I need to extract information from an unstructured web page in Android. The information I want is embedded in a table that doesn't have an id.
<table>
<tr><td>Description</td><td></td><td>I want this field next to the description cell</td></tr>
</table>
Should I use
Pattern Matching?
Use BufferedReader to extract the information?
Or are there faster way to get that information?
I think in this case it makes no sense to look for a fast way to extract the information as there is virtually no performance difference between the methods already suggested in answers when you compare it to the time it will take to download the HTML.
So assuming that by fastest you mean most convenient, readable and maintainable code, I suggest you use a DocumentBuilder to parse the relevant HTML and extract data using XPathExpressions:
Document doc = DocumentBuilderFactory.newInstance()
.newDocumentBuilder().parse(new InputSource(new StringReader(html)));
XPathExpression xpath = XPathFactory.newInstance()
.newXPath().compile("//td[text()=\"Description\"]/following-sibling::td[2]");
String result = (String) xpath.evaluate(doc, XPathConstants.STRING);
If you happen to retrieve invalid HTML, I recommend to isolate the relevant portion (e.g. using substring(indexOf("<table")..) and if necessary correct remaining HTML errors with String operations before parsing. If this gets too complex however (i.e. very bad HTML), just go with the hacky pattern matching approach as suggested in other answers.
Remarks
XPath is available since API Level 8 (Android 2.2). If you develop for lower API levels you can use DOM methods and conditionals to navigate to the node you want to extract
The fastest way will be parsing the specific information yourself. You seem to know the HTML structure precisely beforehand. The BufferedReader, String and StringBuilder methods should suffice. Here's a kickoff example which displays the first paragraph of your own question:
public static void main(String... args) throws Exception {
URL url = new URL("http://stackoverflow.com/questions/2971155");
BufferedReader reader = null;
StringBuilder builder = new StringBuilder();
try {
reader = new BufferedReader(new InputStreamReader(url.openStream(), "UTF-8"));
for (String line; (line = reader.readLine()) != null;) {
builder.append(line.trim());
}
} finally {
if (reader != null) try { reader.close(); } catch (IOException logOrIgnore) {}
}
String start = "<div class=\"post-text\"><p>";
String end = "</p>";
String part = builder.substring(builder.indexOf(start) + start.length());
String question = part.substring(0, part.indexOf(end));
System.out.println(question);
}
Parsing is in practically all cases definitely faster than pattern matching. Pattern matching is easier, but there is a certain risk that it may yield unexpected results, certainly when using complex regex patterns.

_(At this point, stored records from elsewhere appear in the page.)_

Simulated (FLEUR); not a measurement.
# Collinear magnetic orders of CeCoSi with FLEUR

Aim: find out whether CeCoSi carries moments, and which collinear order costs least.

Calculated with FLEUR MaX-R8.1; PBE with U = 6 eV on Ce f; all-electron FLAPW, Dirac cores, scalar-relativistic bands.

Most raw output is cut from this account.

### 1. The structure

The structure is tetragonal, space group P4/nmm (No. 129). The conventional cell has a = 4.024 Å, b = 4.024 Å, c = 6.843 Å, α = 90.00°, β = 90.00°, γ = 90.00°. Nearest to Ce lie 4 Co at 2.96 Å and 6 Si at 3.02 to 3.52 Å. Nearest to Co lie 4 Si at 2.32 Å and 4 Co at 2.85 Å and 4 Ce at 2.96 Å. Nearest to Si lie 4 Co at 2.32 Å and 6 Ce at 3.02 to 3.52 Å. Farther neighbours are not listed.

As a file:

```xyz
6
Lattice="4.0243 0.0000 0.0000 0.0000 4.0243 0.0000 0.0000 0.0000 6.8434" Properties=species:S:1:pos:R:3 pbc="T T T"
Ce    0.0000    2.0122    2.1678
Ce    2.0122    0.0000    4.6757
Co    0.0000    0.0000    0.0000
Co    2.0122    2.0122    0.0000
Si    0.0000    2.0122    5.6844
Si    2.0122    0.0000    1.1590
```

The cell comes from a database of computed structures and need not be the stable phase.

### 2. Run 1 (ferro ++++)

You can also consider to use a more flexible 3rd party HTML parser instead of writing one yourself. It will not be as fast as parsing yourself with beforehand known information. It will however be more concise and flexible. With decent HTML parsers the difference in speed is pretty negligible. I strongly recommend Jsoup for this. It supports jQuery-like CSS selectors. Extracting the firsrt paragraph of your question would then be as easy as:
public static void main(String... args) throws Exception {
Document document = Jsoup.connect("http://stackoverflow.com/questions/2971155").get();
String question = document.select("#question .post-text p").first().text();
System.out.println(question);
}
It's unclear what web page you're talking about, so I can't give a more detailed example how you could select the specific information from the specific page using Jsoup. If you still can't figure it at your own using Jsoup and CSS selectors, then feel free to post the URL in a comment and I'll suggest how to do it.
When you Scrap Html webPage. Two things you can do for it. First One is using REGEX. Another One is Html parsers.
Using Regex is not preferable by all. Because It causes logical exception at the Runtime.
Using Html Parser is More Complicated to do. you can not sure proper output will come. its too made some runtime exception by my experience.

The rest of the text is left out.